Bruce Meyers’ Call To Baja Book Shares The Manx Buggy Origin Story

Bruce Meyers’ Call To Baja Book Shares The Manx Buggy Origin Story

The Meyers Manx dune buggy is an icon of the 1960s and Mexico’s Baja peninsula is hallowed ground for off-road racing. The history of both are intertwined, and the book Call To Baja by the Manx’s inventor himself takes a look at the early days of off-road adventure.

I guess I should say “recreational off-road adventure” because technically humans were adventuring without roads since before recorded history. But you know what I meant.

(Full Disclosure: The book’s distributor sent me a free copy of Call To Baja with a t-shirt from sister outfit Dirt Co.)

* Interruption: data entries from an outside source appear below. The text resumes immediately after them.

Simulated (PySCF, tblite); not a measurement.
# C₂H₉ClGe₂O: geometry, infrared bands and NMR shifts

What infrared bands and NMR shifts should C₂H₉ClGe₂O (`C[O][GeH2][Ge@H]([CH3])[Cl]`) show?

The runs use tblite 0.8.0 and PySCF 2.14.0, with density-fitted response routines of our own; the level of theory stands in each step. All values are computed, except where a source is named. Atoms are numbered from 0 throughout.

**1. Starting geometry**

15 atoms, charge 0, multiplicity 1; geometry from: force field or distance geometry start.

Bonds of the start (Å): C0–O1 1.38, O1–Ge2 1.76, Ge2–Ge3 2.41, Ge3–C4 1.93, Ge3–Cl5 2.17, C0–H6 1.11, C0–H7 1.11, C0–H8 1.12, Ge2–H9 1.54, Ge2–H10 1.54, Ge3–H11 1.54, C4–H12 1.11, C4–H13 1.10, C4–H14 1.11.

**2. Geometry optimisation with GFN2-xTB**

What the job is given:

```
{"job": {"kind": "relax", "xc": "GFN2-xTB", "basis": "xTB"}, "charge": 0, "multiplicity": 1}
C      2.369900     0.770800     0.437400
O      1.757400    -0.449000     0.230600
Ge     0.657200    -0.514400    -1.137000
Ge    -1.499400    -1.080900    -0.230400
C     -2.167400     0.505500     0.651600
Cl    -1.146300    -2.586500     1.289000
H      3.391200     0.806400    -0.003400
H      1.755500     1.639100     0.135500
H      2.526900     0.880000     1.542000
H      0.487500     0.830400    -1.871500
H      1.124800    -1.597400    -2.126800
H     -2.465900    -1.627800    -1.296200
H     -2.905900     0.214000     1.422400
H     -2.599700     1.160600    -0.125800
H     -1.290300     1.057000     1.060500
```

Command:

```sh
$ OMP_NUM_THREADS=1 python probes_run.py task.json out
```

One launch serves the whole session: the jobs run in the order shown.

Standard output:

Bruce Meyers (not to be confused with Bruce Meyer, no “s,” a fairly well-known car collector who did not invent the Manx buggy) is in his 90s now. You might have seen him cited last year when VW trotted out its electric buggy concept with his blessing. But in 1964, Manx and his friends were exploring Mexico’s western peninsula in simple, home-built VW Beetle-based vehicles, running down “roads” that are still pretty rough in 2020.

Meyers raced in Baja into the 2000s, but the most interesting bits of Call To Baja are pictures of what the place looked like in the ’60s and ’70s. Spoiler alert: It wasn’t all that different from the way it looks now! It’s also cool to see early iterations of the Manx and some of Meyers’ illustrations. He’s a genuinely talented artist, as you can see from some of the sketches published in the book.

The synopsis of the saga is that the Meyers Manx buggy owes its existence to the combination of traits that Meyers himself had… he was adventurous, artistic, and entrepreneurial at a time and place where off-road action was starting to become a thing.

He wanted to see Baja, so he built a car. He had an eye for design, so that car ended up looking great. And when he realised there was a demand for the sweet little machine he’d brought to life, he figured out how to get car bodies stamped out en mass. Relatively speaking, of course.

Meanwhile, he ended up becoming one of off-road racing’s pioneers with his not-a-truck, not-a-car, definitely-not-a-motorcycle vehicle. You might even argue that his platform inspired the UTV buggies that are now ubiquitous everywhere off-road driving is a thing.

Flipping through Call To Baja’s 76 pages, I do have to acknowledge that it’s apparent Meyers’ creative flair applies more to visual skills than storytelling. The book opens with a reference to Webster’s Encyclopedic Dictionary and a cringey passage about an awkward interaction with a prostitute. But be that as it may, Meyers was indeed one of the O.G.s of off-road racing and innovation as we know it and we’re lucky to have his record of that scene’s early days.

You can cop the book for $36 from the Meyers Manx website. The paperback’s big and wide, and the old photographs in it are faithfully restored in impressively good resolution. My copy’s been on my desk for a few weeks now and I’ve enjoyed thumbing through it more than a couple of times.